SQL Server 2019 introduces “Intelligent Query Processing” (IQP), a suite of features that fix performance issues automatically without code changes. We look at Adaptive Joins and Scalar UDF Inlining.
Adaptive Joins
Traditionally, the optimizer chooses Nested Loop vs Hash Join based on *estimated* row count. If estimates are wrong, performance tanks. Adaptive Joins defer this decision until runtime.
flowchart TB
Start[Query Start] --> Scan[Scan Input]
Scan --> Check{Row Count > Threshold?}
Check -->|Yes| Hash[Hash Join]
Check -->|No| Loop[Nested Loop Join]
Hash --> Result
Loop --> Result
style Check fill:#FFF9C4
Scalar UDF Inlining
Scalar User Defined Functions have historically been performance killers because they prevent parallelism and are executed row-by-row. 2019 automatically inlines them into the main query.

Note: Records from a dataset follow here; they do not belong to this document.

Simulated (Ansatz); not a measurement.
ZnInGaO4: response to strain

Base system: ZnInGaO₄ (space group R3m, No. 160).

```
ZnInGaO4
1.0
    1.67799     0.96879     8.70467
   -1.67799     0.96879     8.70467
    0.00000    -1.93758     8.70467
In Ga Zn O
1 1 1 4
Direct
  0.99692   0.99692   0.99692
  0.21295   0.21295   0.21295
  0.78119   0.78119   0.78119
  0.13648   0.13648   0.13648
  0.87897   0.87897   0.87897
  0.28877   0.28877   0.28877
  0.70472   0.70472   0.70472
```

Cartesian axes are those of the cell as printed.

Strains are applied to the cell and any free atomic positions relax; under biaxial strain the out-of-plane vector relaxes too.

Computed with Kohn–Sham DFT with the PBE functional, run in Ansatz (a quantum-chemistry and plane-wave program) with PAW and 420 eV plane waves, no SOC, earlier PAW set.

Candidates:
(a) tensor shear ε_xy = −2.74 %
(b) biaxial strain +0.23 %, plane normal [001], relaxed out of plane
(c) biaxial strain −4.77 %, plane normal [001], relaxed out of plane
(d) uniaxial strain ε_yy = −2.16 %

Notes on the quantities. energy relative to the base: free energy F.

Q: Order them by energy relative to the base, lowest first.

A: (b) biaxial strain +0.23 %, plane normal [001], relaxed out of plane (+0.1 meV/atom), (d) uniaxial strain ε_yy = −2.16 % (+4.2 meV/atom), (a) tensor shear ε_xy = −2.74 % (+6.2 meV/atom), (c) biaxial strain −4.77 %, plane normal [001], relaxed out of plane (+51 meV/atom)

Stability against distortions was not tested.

-- This UDF, which used to be slow...
CREATE FUNCTION dbo.GetTax(@amt money) RETURNS money AS
BEGIN
RETURN @amt * 0.2;
END
-- ...is now compiled as if you wrote:
SELECT OrderId, (Amount * 0.2) as Tax FROM Orders
Key Takeaways
- Upgrade compilation compatibility level to 150 to enable IQP.
- Greatly improves workloads with varying data distribution.
- Reduces the need for manual hint tuning.